I don’t usually talk about strategy too much on here, because this blog is about poker tells, not about poker strategy. There are much better blogs and forums to read about strategy in. I also don’t claim to be a great poker strategist, so consider yourself forewarned. I’m writing this for my own self-interest; to plug a leak I’ve been noticing in my no-limit game. I’ve noticed that when I’m fairly deep with a decent, aggressive opponent, I often play big overpairs and flopped top pairs in a suboptimal way. Similar to the leak I noticed in my limit game, I’ve noticed that I am too apt to be afraid of my hand becoming transparent as an overpair or top pair hand, and I get nervous that I’m opening myself up to aggressive plays from opponents who sense that I have a good but not great hand.
For instance, if I have KK, and I raise and get it heads-up in a no-limit game, and my opponent is aggressive, and both me and my opponent have around 150 big blinds or more, and I’m first to act, then I tend to “play dead” too much. I am often not wanting to make that continuation bet, even on a super dry, unscary board, because if I get called, I don’t like feeling at the mercy of a bad turn card and feeling like I have to make a large bet on the turn and not know where I am. Or if I continuation-bet and get raised there, that also puts me in an uncomfortable spot. I tend to give my aggressive opponents too much credit for being able to make big plays at me, and I don’t like to get myself in tough spots where I have to decide for my stack if I’m facing a huge hand or a bluff. Part of this is just discomfort at playing a good-but-not-great hand out of position against an aggressive player, which is a reasonable situation to be concerned in. But I think I’ve got a bit of a phobia and definitely tend to not be playing these spots as I should.
Part of that phobia is that I dread having to lay down an overpair or a similar hand if I do come to the conclusion I should fold. That’s probably the crux of the matter; that fear that I made a weak laydown and am being run over. Nobody wants to feel that they’re being run-over, and in avoiding those situations I think I am playing far from optimally.

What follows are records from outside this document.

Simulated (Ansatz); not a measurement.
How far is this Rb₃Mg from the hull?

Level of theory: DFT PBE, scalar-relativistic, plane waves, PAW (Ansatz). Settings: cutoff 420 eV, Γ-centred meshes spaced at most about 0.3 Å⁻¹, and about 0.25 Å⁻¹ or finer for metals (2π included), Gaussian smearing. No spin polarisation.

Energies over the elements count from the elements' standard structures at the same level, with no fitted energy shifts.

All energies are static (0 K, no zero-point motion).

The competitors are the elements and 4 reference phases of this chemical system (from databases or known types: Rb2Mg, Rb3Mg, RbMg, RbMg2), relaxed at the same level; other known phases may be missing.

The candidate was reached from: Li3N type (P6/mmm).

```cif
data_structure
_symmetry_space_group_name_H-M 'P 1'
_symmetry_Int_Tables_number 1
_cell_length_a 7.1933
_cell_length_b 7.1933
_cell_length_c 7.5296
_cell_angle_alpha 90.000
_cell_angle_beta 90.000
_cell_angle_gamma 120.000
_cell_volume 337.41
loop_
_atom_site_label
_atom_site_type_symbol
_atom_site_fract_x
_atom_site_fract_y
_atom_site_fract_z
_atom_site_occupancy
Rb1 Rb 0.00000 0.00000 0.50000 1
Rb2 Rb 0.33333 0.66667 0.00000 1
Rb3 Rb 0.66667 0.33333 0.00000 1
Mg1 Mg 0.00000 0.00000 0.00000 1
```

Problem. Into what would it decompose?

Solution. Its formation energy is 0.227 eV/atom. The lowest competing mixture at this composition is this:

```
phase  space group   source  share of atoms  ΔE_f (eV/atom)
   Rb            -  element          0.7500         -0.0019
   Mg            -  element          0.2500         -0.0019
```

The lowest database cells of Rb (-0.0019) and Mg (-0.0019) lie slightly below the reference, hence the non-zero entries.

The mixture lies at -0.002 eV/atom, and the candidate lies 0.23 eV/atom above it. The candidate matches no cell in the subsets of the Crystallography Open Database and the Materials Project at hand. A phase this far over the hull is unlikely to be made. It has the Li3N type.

I don’t think I should be afraid to play these spots more aggressively, because I usually play aggressively enough to where my opponents shouldn’t have a sense of my strength or lack of it in these situations. For example, of course I would bet out in the same way with a flopped set in such a situation. And I would bet out with air on the flop most of the time, and I’d follow up with a turn bet with air a good amount of the time. I shouldn’t worry so much about being exploitable or obvious when I actually have a decent hand, because my opponents are, or should be, just as afraid of me having a big hand, or making a move on them, as I am of them. When we play scared, even if it’s just a little scared, we tend to forget that our opponents have every reason to fear us as we have to fear them. As is typical with my low poker self-esteem, I tend to give my opponents more credit for hand-reading ability and aggression than they have actually shown.
Sure, some brave opponent might occasionally make moves on me and I’ll have to fold a top pair/overpair type hand. But that won’t happen often considering there just aren’t that many players who will play for stacks without very strong hands. And even if someone does make a move on me, I will make the right play in at least some of those spots. And if my opponent is so aggressive that I have to rightfully fear a move so frequently that it’s really a concern, then “playing dead” will actually become the proper strategy for some of those hands. But I think that’s a rare game where that should be a frequent strategy.
Basically, it boils down to; even when I don’t think I’m playing scared, I am playing a little scared in situations like these, and it helps to try to be consciously aware of what factors are making me “scared” and if they are real concerns or just figments of my overactive imagination.